THE life of a Ryedale war hero whose grave was laying overgrown in a churchyard is to be celebrated in a special service for the First World War centenary.

Gunner Edgar Cousins is the only Pickering man who died after active service during the First World War to be buried in the town. He was wounded in France, aged 35, and invalided back to England where he later died and was buried with full military honours.

A memorial service will be held in his memory on Saturday, November 10, at 10.45am, at Gunner Cousins’ graveside at the rear of the church of St Peter and St Paul’s. It will be a mark of respect for Edgar and the 78 other Pickering men who lost their lives serving their country a 100 years ago.

The service has been prompted by historian and author Gordon Clitheroe who felt that Edgar and the 78 other men who died in the war should be remembered.

“I felt there was a real danger that Edgar’s contribution and indeed that of the others would not be properly recognised this centenary year,” he said.

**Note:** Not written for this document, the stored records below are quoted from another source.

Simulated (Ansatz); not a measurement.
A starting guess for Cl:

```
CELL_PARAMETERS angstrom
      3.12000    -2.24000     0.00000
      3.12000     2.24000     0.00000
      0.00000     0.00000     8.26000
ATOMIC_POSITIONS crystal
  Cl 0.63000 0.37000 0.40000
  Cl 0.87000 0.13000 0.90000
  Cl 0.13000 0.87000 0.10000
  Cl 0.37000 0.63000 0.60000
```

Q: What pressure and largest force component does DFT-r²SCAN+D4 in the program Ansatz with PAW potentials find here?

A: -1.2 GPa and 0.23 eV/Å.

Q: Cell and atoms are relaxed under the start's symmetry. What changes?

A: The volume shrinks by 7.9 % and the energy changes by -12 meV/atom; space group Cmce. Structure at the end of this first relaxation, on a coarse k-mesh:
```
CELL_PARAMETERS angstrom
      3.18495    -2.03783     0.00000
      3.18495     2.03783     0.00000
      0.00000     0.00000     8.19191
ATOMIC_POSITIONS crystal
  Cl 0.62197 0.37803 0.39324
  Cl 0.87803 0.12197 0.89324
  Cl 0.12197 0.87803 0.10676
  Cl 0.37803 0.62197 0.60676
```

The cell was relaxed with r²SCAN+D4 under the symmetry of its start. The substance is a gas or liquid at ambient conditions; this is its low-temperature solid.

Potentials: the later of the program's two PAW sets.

“Now, thanks to the community pulling together, a path to and from it and around the grave itself has been cleared and tidied up and we can have a fitting, short service to remember Edgar and the men who sacrificed so much for us all.”

Father Anthony Pritchett, Ryedale Lions Club, the Pickering branch of the Royal British Legion, Pickering Town Council and Beck Isle Museum have worked together to organise the service for the soldier.

The last post will be played by a relative of Edgar, Sharon Allanson and the Swinton Brass Band.